I thought about writing something Sarah Palin's curious decision to resign as Governor of Alaska. Then Peggy Noonan came along today with this column from the Wall Street Journal.
It's a pretty thoughtful bit of writing, as usual. I don't always agree with what Noonan has to say, but she usually makes a good case. In this instance, I'm not sure I buy the line about the left and the media overplaying their hand with attacks on Palin's children. I don't think of either of those institutions as monoliths, and most of the criticism I heard was about some conservatives' reaction to the news about Palin's teen daughter (as in, good for her for having the baby rather than criticizing premarital sex).
Even so, Noonan does mention in passing the problem that Palin has had in expressing principles and opinions about the state of the world. That raises an interesting question.
When was the last time the Republican Party had a Presidential candidate that you would drive a good-sized distance to hear speak?
I would submit it was Ronald Reagan in 1984. Let's look at what we've had since then. George Bush ran in 1988 and 1992. Dana Carvey's impression was a show-biz version of Bush's speaking style, but it's fair to say Bush rarely inspired. If you've ever read a text of a Bob Dole speech from 1996, you know how badly he could come across. George W. Bush's problems with the language are well-known. John McCain wasn't too bad when he was shooting straight early in the campaign, but he did become a little programmed and less interesting later on.
The two best speakers the Democrats have offered in that time period are Barack Obama, who clearly knows how to put together a sentence, and Bill Clinton, whose brainpower usually was on display when he talked. Clearly the Democrats weren't overloaded with speechmaking talents in the past quarter-century. John Kerry, Al Gore and Michael Dukakis were not exactly William Jennings Bryan when it comes to speech-making. Without that edge, they might not ever have won an election.
There has been plenty of talk about how the Republican Party has to come up with some new ideas (most of this talk has come from the center and left, of course). There's always another side of the story that can be told. I'm starting to think that the identity of the party's leadership may come down to who is doing the telling.
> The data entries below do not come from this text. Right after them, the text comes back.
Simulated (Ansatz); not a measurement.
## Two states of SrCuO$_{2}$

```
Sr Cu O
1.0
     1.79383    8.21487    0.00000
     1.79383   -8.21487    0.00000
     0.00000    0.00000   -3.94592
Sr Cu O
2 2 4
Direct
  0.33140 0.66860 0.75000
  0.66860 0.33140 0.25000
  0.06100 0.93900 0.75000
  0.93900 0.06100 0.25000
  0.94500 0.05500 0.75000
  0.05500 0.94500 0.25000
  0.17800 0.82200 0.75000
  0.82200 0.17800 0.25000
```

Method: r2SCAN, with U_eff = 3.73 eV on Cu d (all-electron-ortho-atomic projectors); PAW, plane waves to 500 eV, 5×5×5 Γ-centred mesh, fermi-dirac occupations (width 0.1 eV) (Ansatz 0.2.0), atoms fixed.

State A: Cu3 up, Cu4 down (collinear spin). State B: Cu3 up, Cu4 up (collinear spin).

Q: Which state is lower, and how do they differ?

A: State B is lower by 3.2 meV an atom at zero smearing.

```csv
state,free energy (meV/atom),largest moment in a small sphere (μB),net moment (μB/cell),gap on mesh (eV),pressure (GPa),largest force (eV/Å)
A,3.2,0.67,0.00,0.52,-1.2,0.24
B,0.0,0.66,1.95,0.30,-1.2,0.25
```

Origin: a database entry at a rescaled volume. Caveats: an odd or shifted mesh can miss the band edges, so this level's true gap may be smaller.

If the Republicans can find someone out there who can express a proposed direction for the party and the country, he or she just might be able to grab the nomination for President in 2012. My guess is that such a person is operating under the radar at the present time, which means he or she is not named Romney, Huckabee or Palin.
That person will have a chance to "invent" himself or herself right before our eyes. Palin did that and did that badly in 2008, and she is almost certainly not going to be able to change the image she first projected as something of a lightweight. If you want to know what a burden that image can be, ask what Dan Quayle is up to these days.